What Does ‘School Turnaround’ Look Like?

Stephanie Johnson, right, walks with state Schools Superintendent Richard Woods, center, through the halls of Maynard Jackson High School in Atlanta. Johnson, now Georgia’s deputy superintendent for school improvement, has been credited with turning around three Atlanta-area high schools as a principal.

Georgia Department of Education

Georgia education officials and lawmakers have turned their attention lately to the concept of “school turnaround.”

The idea is to drastically improve schools considered “low-performing” or not meeting state standards. The Georgia Legislature passed a law in 2017 requiring the state to hire a Chief Turnaround Officer to oversee school turnaround efforts. The state board of education tapped Dr. Eric Thomas for that role in October.

However, the work isn’t easy.

To find out how it’s done, WABE spoke with Stephanie Johnson. She’s Georgia’s deputy superintendent for school improvement. She’s also credited with turning around three Atlanta-area high schools as a principal.

Most recently, she led Atlanta’s Maynard Jackson High School. She was hired in 2012 and knew she had her work cut out for her.

“There were many deficits across operations and behavior as well as instructional performance and leadership that were [contributing] to low-performance on tests,” Johnson said.

However, she also knew she needed to take on one issue at a time.

“You’re not going to just walk into a school situation and just say to a child, ‘We’re going to teach you Shakespeare,’” she said. “’We’re going to teach you algebra, and you’re going to get your test scores up,’ because they don’t care.”

So, Johnson started with one of the school’s biggest problems: gang violence.

“We were dealing with some drug deals, and police coming in on Monday morning with probation officers, that kind of thing,” she said. “I wanted to put a stop to it.”

She found out who the gang leaders were and started sitting with them at lunch.

“One day at lunch, we’re sitting down talking to one of the young men, his name was Nick,” Johnson said. “I said, ‘Nick, tell me why y’all act a fool out in the street. I don’t get this.’”

Nick told her, “Mrs. Johnson, I’m just going to tell you the truth: when kids don’t have anything to do, we can get into some trouble.”

Johnson let Nick know she was willing to negotiate … sort of.

“What would it take?” Johnson asked Nick. “What would it take for you not to get in trouble? Because y’all are embarrassing me. The police coming in here and all of that? Y’all are embarrassing me.”

Nick asked her, “Can you get me a job?”

She told him, “If y’all will stop acting up, I’ll get you a job.’”

That’s what Johnson did. She didn’t stop with Nick. She says school officials helped more than 500 people find jobs for students and their parents.
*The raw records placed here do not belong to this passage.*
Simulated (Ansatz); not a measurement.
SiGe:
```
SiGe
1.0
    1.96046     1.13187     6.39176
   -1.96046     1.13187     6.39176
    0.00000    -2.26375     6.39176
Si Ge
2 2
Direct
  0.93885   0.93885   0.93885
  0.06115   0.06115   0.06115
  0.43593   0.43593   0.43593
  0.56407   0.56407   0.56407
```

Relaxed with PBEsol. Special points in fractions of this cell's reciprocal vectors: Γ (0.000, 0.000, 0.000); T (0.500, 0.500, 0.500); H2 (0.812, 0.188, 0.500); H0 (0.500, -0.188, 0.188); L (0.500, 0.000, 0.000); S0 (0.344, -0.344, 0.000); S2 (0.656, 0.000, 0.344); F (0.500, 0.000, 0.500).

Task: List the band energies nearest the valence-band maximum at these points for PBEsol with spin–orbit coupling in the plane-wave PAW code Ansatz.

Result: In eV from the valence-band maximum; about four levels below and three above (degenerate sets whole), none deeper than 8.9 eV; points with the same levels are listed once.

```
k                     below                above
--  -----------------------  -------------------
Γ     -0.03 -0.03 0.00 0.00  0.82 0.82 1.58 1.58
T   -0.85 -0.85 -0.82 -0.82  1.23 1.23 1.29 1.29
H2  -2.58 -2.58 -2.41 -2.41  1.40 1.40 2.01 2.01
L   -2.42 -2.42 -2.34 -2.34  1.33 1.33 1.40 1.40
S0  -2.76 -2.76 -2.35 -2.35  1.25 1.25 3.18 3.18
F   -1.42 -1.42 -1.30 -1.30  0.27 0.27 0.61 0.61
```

“We just called [businesses], and everybody we called in that community — the local bakery, the local grocery stores — they all hired our kids,” she said.

Then the school created a system. Students could apply for jobs if they had good attendance and good grades. Soon afterward, Johnson says things started to change.

“Violence is going down; crime is going down,” she said. “We started watching [the] graduation rate go up. Test scores start going up.”

Jackson’s graduation rate increased more than 20 percentage points during Johnson’s tenure as principal.

However, Johnson says the school’s success wasn’t just a result of getting students jobs.  She also met with members of the community to gauge their expectations and commitment to the school. She was surprised by the items on their wish list.

“They wanted an [International Baccalaureate] program,” she said. “They wanted an [Advanced Placement] program. They wanted early college, foreign language, world travel. They wanted everything.”

Johnson told them she’d do it if they backed her up. She says they stepped up to the plate. Businesses and other stakeholders donated money. College students volunteered to help with robotics clubs and science projects. Parents helped create bike clubs and rooftop gardens. Teachers volunteered to coach sports teams.

“My thought in turnaround at that point was, ‘I’m going to come in and I’m going to fix you academically,’” Johnson said. “But then I realized turnaround is not just academics — and I’d done it twice — turnaround is what you do to build, accelerate and engage your entire community in a process that can be sustainable and meets the needs of the stakeholders who live there.”

Now that Johnson leads school improvement efforts for the entire state, she wants to help other schools engage and serve their communities.

“Even if you are a school district that you are so poor you don’t have extra funds, we have that bucket here,” she said. “So, whenever you have a gap, you can call and say, ‘Stephanie, how do we get grants and partnerships?’ And I’m able to have this bucket of grants and partners around you and say, ‘Here are some.’ I think that’s our role.”